Linear sweep voltammograms of BDT-ETTA films on ITO performed in the dark (black) and under AM 1.5 illumination through the substrate (red). The combination of BDT-ETTA with platinum nanoparticles (solid lines) leads to an increased photocurrent over the whole potential range compared to bare BDT-ETTA films (dashed lines).

Conclusion

Our results show that BDT-ETTA COF films are viable photocathodes for light-driven water reduction. The material meets the requirements for this application, which include efficient light harvesting, suitable band positions, and stability. The polyimine framework BDT-ETTA is the first to be investigated in this context, representing an unexplored field of applications for COFs. Given the enormous diversity of molecular building units that can be employed in the construction of COFs, both the development of new framework structures and fine-tuning the properties of existing ones are possible. We envision that future research on combinations of building blocks and stacking modes and the combination of the photoabsorber with suitable cocatalysts will allow for further optimizing charge carrier lifetimes, long-term stability, and charge transfer kinetics in order to improve the conversion efficiency obtainable from COF-based photoelectrodes.

Experimental Section

All reagents and solvents were obtained from commercial suppliers and used as received: benzo(1,2-b:4,5-b′)dithiophene (>98%, TCI), benzyl alcohol (BnOH, anhydrous, Sigma-Aldrich), mesitylene (Mes, anhydrous, Sigma-Aldrich), tetrahydrofuran (THF, extra dry, stabilized, Acros Organics), acetonitrile (Sigma-Aldrich), ITO glass substrates (Visiontek, 12 Ω/sq), FTO-coated glass substrates (Pilkington, 7 Ω/sq).

General Procedure for BDT-ETTA COF Films

Under argon, BDT (7.88 mg, 0.032 mmol) and ETTA (76.28 mg, 0.016 mmol) were finely ground, added to a PTFE autoclave, and suspended in a mixture of benzyl alcohol and mesitylene (v/v 1:1, 2000 μL). A glass slide holder, containing ITO or FTO slides, was introduced to the liner. Acetic acid (6 M, 200 μL) was added, the autoclave was sealed, and the mixture was kept at 120 °C for 3 days. The resulting orange film was rinsed with anhydrous THF and dried under reduced pressure. COF bulk material that precipitated beneath the film substrate holder was filtered and purified in a Soxhlet extractor for 24 h with anhydrous THF.

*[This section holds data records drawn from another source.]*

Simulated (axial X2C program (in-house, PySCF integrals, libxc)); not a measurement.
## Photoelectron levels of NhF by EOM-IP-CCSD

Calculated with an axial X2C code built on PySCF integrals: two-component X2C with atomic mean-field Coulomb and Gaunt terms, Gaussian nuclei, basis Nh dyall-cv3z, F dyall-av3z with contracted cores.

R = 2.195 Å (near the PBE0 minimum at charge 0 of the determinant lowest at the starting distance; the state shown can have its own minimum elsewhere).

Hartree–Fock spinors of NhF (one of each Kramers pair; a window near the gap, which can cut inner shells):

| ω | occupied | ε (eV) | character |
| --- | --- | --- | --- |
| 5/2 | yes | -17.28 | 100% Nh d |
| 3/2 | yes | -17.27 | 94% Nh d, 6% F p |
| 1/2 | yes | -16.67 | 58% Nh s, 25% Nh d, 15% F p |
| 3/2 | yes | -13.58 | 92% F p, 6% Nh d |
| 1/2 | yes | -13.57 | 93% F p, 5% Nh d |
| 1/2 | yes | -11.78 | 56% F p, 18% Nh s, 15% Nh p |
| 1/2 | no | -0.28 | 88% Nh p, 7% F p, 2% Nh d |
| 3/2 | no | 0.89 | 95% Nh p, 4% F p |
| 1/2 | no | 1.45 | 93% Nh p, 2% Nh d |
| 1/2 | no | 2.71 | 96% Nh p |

Structural Characterization

1H NMR spectra were recorded on Bruker AV 400 and AV 400 TR spectrometers. Proton chemical shifts are expressed in parts per million (δ scale) and are calibrated using residual nondeuterated solvent peaks as an internal reference (e.g., DMSO-d6: 2.50 ppm). Ultraviolet–vis–infrared diffuse reflectance spectra (Kubelka–Munk spectrum) of the films were recorded on a PerkinElmer Lambda 1050 spectrometer equipped with a 150 mm integrating sphere. Thin film absorbance spectra were measured by illuminating the sample though the substrate side and correcting for reflection.[57] Scanning electron microscopy (SEM) images were recorded with a JEOL 6500F and an FEI Helios NanoLab G3 UC scanning electron microscope equipped with a field emission gun operated at 3–5 kV. Transmission electron microscopy (TEM) was performed on an FEI Titan Themis equipped with a field emission gun operated at 300 kV. X-ray diffraction (XRD) measurements were performed using a Bruker D8 Discover with Ni-filtered Cu Kα radiation and a LynxEye position-sensitive detector. Experimental XRD data were used for Pawley refinement to optimize the hypothetical structure. The initial structure models of the COFs were built using the Forcite module of the Accelrys Materials Studio software package. We applied the space group with the highest possible symmetry, i.e., P6, taking into account the propeller-like conformation of the central building blocks. Using this coarse model we determined the unit cell parameters via Pawley refinement of the PXRD data. Nitrogen sorption isotherms were recorded on a Quantachrome Autosorb 1 at 77 K within a pressure range from p/p0 = 0.001 to 0.98. Prior to the measurement of the sorption isotherms the samples were heated for 24 h at 120 °C under turbo-pumped vacuum. For the evaluation of the surface area the BET model was applied between 0.05 and 0.2 p/p0. Pore size distributions were calculated using the QSDFT equilibrium model with a carbon kernel for cylindrical pores.